LiNGUA UX & Rebrand
Duration
Oct '20 - Nov '20
Category
UX
Branding
Contributors
Myself
SUMMARY
Language for one, all, each, and every – captured throughout daily routine and habits.
MY ROLE
Identify, research, and design an app version of a flexible conjugation website, schoLINGUA.
THE CLIENT
schoLINGUA
THE PROBLEM
As a language learner myself, my discovery of SchoLINGUA was lifechanging. The system has the right idea to allow usre customization for creating conjugation quizzes, but the aesthetic and experience wa slacking, which led me to re-design and overhaul it into an app format.
THE SOLUTION
Identifying current features, I began listing the site's criteria that could use refreshers for its form and function.
THE PROCESS

Discovery

Among identifying current features and user experience pain points, I created a survey with fourteen questions, of which I received seven responses. Questions focused in on prior quiz making and study experiences with pre-existing platforms as well as language study, learning styles, and what processes have slowed down or improved learning a new language.

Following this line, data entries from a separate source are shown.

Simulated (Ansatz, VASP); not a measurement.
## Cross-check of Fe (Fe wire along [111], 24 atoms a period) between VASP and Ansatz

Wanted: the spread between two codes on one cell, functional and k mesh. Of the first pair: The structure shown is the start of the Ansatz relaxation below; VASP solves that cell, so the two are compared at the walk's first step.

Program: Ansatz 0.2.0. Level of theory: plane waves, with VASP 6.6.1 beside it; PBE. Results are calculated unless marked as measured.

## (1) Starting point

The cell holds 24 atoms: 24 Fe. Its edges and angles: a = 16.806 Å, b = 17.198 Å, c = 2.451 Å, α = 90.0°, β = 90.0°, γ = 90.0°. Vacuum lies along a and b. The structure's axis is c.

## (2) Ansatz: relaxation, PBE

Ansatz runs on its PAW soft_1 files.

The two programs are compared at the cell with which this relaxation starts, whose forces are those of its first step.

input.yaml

Research I: Survey Analysis

Competitor Feature Analysis

Upon looking at five other quiz-taking, language learning platforms, I compiled a list of their best features. Whether you're redesigning or creating an entirely new product, reinventing the wheel isn't always necessary. Identifying quality pre-existing user experiences is one of the first few steps in overhauling the UX of a product and making it much stronger, more useable, and personable.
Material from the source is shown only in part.